Volume One, Boxers, tells the story of Little Bao, a youngest son who becomes a leader among the "boxers" or The Society of the Righteous and Harmonious Fist, who use kung fu and the magic of the the Chinese gods to fight against the injustices of the "foreign devil" Europeans and their followers the "secondary devil" Chinese Christians.

Volume Two, Saints, tells the story of Four-Girl, an unwanted daughter who isn't even given a proper name by the family patriarch. A series of events, and her belief that she needs forgiveness for a terrible crime, leads her to embrace Christianity, where she receives a real name for the first time at baptism, becoming Vibiana. However, as stories of the violence of The Society of the Righteous and Harmonious Fist against Chinese Christian converts spreads, Vibiana struggles to decide the meaning of her identity as both Chinese and Christian and also the meaning of a series of dreams she begins to have in which she sees a Christian warrior girl.


Donald R. McClarey said...

I sense a Great War theme in this list! World War I is a vast historical phenomenon that is still too recent in time for us to grasp.

You have probably already read these but my suggestions for further reading on this subject:

1. Goodbye to all That-Robert Graves' memoir of his time as an infantry officer in France during the Great War is simply a marvel as he had a front row seat to the ending of an old world and the birth of a new.
2. Churchill's World Crisis-The one volume condensed version should be passed by in favor of the multi-volume full work. Self-serving, the Gallipoli sections should especially be read with a skeptical eye, it is filled with insights that only a master politician and a master historian could provide.
3.Hew Strachan's To Arms, the first volume of his exhaustive history of World War 1. His one volume history of the War is also worth reading as is anything he has written. Strachan is able to see both the forest and the trees in complex historical situations, a rare gift among historians.
4. Martin Gilbert's First World War. The last major history of the War with lots of interviews with participants. Gilbert gives a compelling account of how the British Army went from a national police force army to a huge professional mass army in four short years.
5. Seven Pillars of Wisdom-Half crazy like its author T.E. Lawrence, but a classic erudite meditation not only on the War in Arabia, but also on war in general by a man who would have been much more comfortable in the 19th century than in the 20th.
6. Infantry Attacks-Erwin Rommel's account of his time as an infantry officer in France and Italy. Fascinating portrayal of how the Germans overcame the defensive advantages of trench warfare with their development of stosstruppen infantry tactics.
7. The Real War, 1914-1918-B.H. Liddell Hart-The volume that changed perceptions about World War I and developed the thesis that most World War I generals were mindless cretins devoted to frontal attacks. I think the thesis is historically a worthless cartoon of what actually happened, but Liddell-Hart's volume is invaluable for understanding how the War was misremembered by succeeding generations.

Darwin said...

Thanks, Donald.

Yes, there is a bit of a World War One theme going on.
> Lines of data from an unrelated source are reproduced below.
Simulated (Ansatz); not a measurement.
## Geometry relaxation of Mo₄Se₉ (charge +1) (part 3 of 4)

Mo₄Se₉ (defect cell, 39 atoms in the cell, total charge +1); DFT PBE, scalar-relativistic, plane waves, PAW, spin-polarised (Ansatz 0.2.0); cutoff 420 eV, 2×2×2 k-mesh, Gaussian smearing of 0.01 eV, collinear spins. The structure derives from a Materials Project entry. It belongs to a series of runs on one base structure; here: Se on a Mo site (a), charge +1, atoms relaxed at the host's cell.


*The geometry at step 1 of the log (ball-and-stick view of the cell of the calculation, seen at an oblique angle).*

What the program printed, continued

I've read Graves and am currently reading Strachan, but the others I haven't read. I should look up Rommel, that sounds like it would be really helpful.

My reading is a bit skewed in that I feel that that British Great War novel genre has already been tried by better hands than me, so I'm framing things up with French, German, Austrian and Russian storylines, but no British storyline. I figure at least that way I'm tackling something a bit more unfamiliar for an English speaking audience.